Togolese student Sarath Sidibe tried to get her name on the electoral register for three days, hoping to vote in her country's legislative and local elections later this year.

But between missing papers, broken registration machines, and above all the crowds, the 22-year-old struggled to get it done. Still, she did not give up.

"This is the first time that I want to vote and I want to get my voter card," she said. "I want things to change in this country."

After boycotting the last elections, Togo's opposition has called for a registration surge, hoping to challenge President Faure Gnassingbe, who has ruled Togo since 2005 after the death of his father -- who governed before him for nearly four decades.

Since coming to office, Gnassingbe has won every election, though the opposition challenged all those results.

Starting last week, including in the capital Lome, the voter registration appears to have generated widespread enthusiasm, and the Independent National Electoral Commission said late Friday that it was extending the deadline.

Initially set for Saturday, registration will now continue until May 8, the commission's president Dago Yabre said in a statement.

Many Togolese were angry over logistical problems and delays getting their voters card.

"The cards are ready and no one is attending to us. It's really unfortunate," said one woman in a group of agitated young people sitting in front of a Lome school set up for voter registration.

Opposition leaders have criticised the process and were calling for an extension.

"The mess we are seeing is the result of poor preparation and the clear desire to limit as much as possible the registration of the populations of this area," the National Alliance for Change coalition said in a statement.

'I have to vote'

No date has been announced for the elections, but they are to be held later this year, Gnassingbe said in December.

The main opposition political parties boycotted the 2018 legislative elections and the electoral census, after denouncing "irregularities".

But leaders of the main opposition parties have been mobilised for several months, calling on supporters to "massively" get out to sign up.

Since Monday, long queues have formed every day at several centres in the capital where voter cards are issued.

In front of the public primary school Be-Aklassouou, supermarket worker Evariste Toganou, 38, was losing patience.

"I'm going to get my voter card regardless of the hassle. Because this time, I have to vote," said Toganou, who did not vote during the 2018 poll.

"The 'real opposition' must regain its place in the National Assembly to properly control those who lead us."

In 2018, Gnassingbe's party won a majority of 59 seats out of 91 in the National Assembly, after the leaders of the main coalition of 14 parties did not present any candidates.

The opposition coalition decided to boycott after more than a year of political standoff and dozens of violently suppressed protests against a reform authorising the president to run for re-election in 2020 and 2025.

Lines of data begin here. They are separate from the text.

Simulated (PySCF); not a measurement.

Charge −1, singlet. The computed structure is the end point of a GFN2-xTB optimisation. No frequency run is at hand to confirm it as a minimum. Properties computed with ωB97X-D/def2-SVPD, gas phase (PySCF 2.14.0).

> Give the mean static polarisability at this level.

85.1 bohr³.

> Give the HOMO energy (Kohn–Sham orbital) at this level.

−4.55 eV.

Gnassingbe came to power after the death of his father, General Gnassingbe Eyadema, who ruled Togo with an iron fist for 38 years.

The West African country of around eight million is ranked among the poorest in the world, and is also struggling with attacks from jihadists from across its northern border with Burkina Faso.

After the voter registration ends in Lome, it will take place in other parts of the country until June 3.